Some things are naturally public goods, meant to be given away to all takers. For a public good, the cost of producing it once, for a single customer, is not much less than the cost of providing it to the world at large. Two of the best examples of public goods are weather forecasts and epidemiological data. This information costs tens of millions of dollars to put together, but the cost of distributing the results is much smaller, in the tens of thousands.
Public goods are typically produced by governments, volunteers, and charities. Some are incidental parts of business operations. Attempts to turn public goods into commercial products lead to enormous inefficiencies and business failures. That’s because the cost of packaging a commercial product may be much higher than that of giving the same product away without the commercial packaging. Imagining, for example, paying for weather forecasts the way you pay for telephone service. It could cost that much to create a billing, security, and legal apparatus around the weather, to collect money from paying customers while preventing the information from leaking out to everyone else.

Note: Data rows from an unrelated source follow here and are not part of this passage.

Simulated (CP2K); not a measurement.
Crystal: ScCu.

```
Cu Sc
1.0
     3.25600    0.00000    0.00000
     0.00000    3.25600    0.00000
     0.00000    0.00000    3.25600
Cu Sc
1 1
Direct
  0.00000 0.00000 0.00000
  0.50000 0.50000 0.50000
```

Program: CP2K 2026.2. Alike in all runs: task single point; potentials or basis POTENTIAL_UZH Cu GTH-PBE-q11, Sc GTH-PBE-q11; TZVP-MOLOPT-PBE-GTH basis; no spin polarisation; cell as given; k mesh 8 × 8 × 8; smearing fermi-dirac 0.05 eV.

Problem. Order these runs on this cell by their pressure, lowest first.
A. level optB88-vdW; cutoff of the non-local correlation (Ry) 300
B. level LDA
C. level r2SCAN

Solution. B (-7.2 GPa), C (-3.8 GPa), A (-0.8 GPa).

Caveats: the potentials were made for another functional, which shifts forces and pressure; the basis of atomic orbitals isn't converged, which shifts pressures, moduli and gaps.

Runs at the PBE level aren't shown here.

The reason this is important right now is that there is a political movement this year to privatize virtually all of the functions of government. In a few cases, the need for privatization is obvious. The government ideally should not be operating a mortgage company or a credit card lender, a golf resort or a shopping mall. But in other cases, the results of privatization could be unpleasant. That is especially the case when ideologues attempt to privatize public goods, such as the weather.